Let $ m \angle AMB' = \alpha$, $ m \angle BMC' = \beta$, and let$ m \angle CMA' = \gamma$. $ MA = MC' \csc \alpha$, $ MB = MC' \sin \beta$, and $ MC = = MA' \csc \gamma$. Then $ \frac {MA' \cdot MB' \cdot MC}{MA \cdot MB \cdot MC} = \sin \alpha \sin \beta \sin \gamma$. Since $ \sin \alpha \sin \beta \sin \gamma$ is positive, it is sufficient to find the values of $ \alpha, \beta, \gamma$ that maximize that expression. By trig Ceva, $ \sin \alpha \sin \beta \sin \gamma = \sin (A - \alpha) \sin (B - \beta) \sin (C - \gamma)$, (where $ A = m \angle CAB$, $ B = m \angle ABC$, and $ C = m \angle BCA$) so we in fact seek to maximimize $ \sin \alpha \sin(A - \alpha) \sin \beta \sin(B - \beta) \sin \gamma \sin (C - \gamma)$. But this is equal to $ \frac {1}{8}(\cos(A - 2\alpha) - \cos A)(\cos(B - 2\beta) - \cos B)(\cos(C - 2 \gamma) - \cos C)$. Since $ 0 \leq \cos(A - 2\alpha) - \cos A \leq 1 - \cos A$, $ 0 \leq \cos(B - 2\beta) - \cos B \leq 1 - \cos B$, and $ 0 \leq \cos(C - 2 \gamma) - \cos C \leq 1 - \cos C$, we have that $ \frac {1}{8}(\cos(A - 2\alpha) - \cos A)(\cos(B - 2\beta) - \cos B)(\cos(C - 2 \gamma) - \cos C)$$ \leq \frac {(1 - \cos A)(1 - \cos B)(1 - \cos C)}{8}$, with equality holding iff $ \alpha = \frac {A}{2}$, $ \beta = \frac {B}{2}$, and $ \gamma = \frac {C}{2}$, so the point $ M$ that maximizes $ p(M)$ is the incenter. $ 8p(M)^2 = (1 - \cos A)(1 - \cos B)(1 - \cos C)$. If $ f(x) = \ln(1 - \cos x)$, $ f''(x) = \frac {1}{\cos x - 1} < 0$, so $ f$ is concave. Hence, by Jensen's inequality, $ f(A) + f(B) + f(C) \leq 3f \left (\frac {A + B + C}{3} \right)$, that is, $ (1 - \cos A)(1 - \cos B)(1 - \cos C) \leq \left (1 - \cos \frac {\pi}{3} \right)^3$, with equality holding iff $ A = B = C$. Hence, $ p(M)$ is maximized when the triangle is equilateral.

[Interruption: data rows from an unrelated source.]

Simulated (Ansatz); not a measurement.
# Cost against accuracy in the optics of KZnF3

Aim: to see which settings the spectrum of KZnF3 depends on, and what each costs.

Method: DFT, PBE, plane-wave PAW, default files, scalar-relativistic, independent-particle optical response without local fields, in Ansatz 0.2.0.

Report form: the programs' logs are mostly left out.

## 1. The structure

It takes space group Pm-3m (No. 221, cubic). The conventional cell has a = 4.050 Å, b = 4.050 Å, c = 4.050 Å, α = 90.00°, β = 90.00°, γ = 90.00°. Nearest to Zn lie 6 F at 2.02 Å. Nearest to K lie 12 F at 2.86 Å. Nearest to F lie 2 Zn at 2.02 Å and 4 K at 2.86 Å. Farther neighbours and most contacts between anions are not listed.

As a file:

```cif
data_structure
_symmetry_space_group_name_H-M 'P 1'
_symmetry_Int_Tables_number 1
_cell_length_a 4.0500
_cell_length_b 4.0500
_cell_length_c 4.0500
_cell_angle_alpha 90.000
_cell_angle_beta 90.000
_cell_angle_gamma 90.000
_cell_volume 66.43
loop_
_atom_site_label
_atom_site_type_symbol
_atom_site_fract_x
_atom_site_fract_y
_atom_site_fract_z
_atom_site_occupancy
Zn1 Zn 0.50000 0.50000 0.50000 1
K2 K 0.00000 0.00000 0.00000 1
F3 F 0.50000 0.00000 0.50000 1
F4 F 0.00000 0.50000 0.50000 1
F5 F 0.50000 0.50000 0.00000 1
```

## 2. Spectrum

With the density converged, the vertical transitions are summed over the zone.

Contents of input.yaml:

Alex stole my solution. =P

My solution is actually a mixture of the above 2 and I wonder if another exists Let $\angle BAM= \angle 1$, $\angle CAM= \angle 2$, $\angle ACM= \angle 3$, $\angle BCM= \angle 4$, $\angle CBM= \angle 5$, $\angle ABM= \angle 6$ Quite simply, $p(M)^2=\prod _{i=1}^{6} \sin (\angle i) \le (\sin (\frac{\sum \angle i}{6})^6 = \frac{1}{2^6}$ $p(M)=\frac{1}{8}$ holds when the triangle is equilateral and $M$ is circumcentre.

Note that $p(M)=\frac{MC'}{MA}\cdot\frac{MA'}{MB}\cdot\frac{MB'}{MC}=\sin\angle MAB\sin\angle MBC\sin\angle MCA$. By Trig Ceva, $\sin\angle MAB\sin\angle MBC\sin\angle MCA=\sin\angle MAC\sin\angle MBA\sin\angle MCB$, so $p(M)^2=\prod\sin\angle MAB\sin\angle MAC=\prod\frac12(\cos(\angle MAB-\angle MAC)-\cos\angle A)$ by Product to Sum. Since $|\angle MAB-\angle MAC|\leq\angle A$, we have that the expression is maximized when $\angle MAB=\angle MAC$. Similar equalities hold true for the other vertices, so $p(M)^2$ and hence $p(M)$ is maximized when $M$ is the incenter. Now $p(M)=\sin\frac{A}{2}\sin\frac{B}{2}\sin\frac{C}{2}$, and by AM-GM and Jensen this is maximized when $\angle A=\angle B=\angle C$, or when $ABC$ is equilateral.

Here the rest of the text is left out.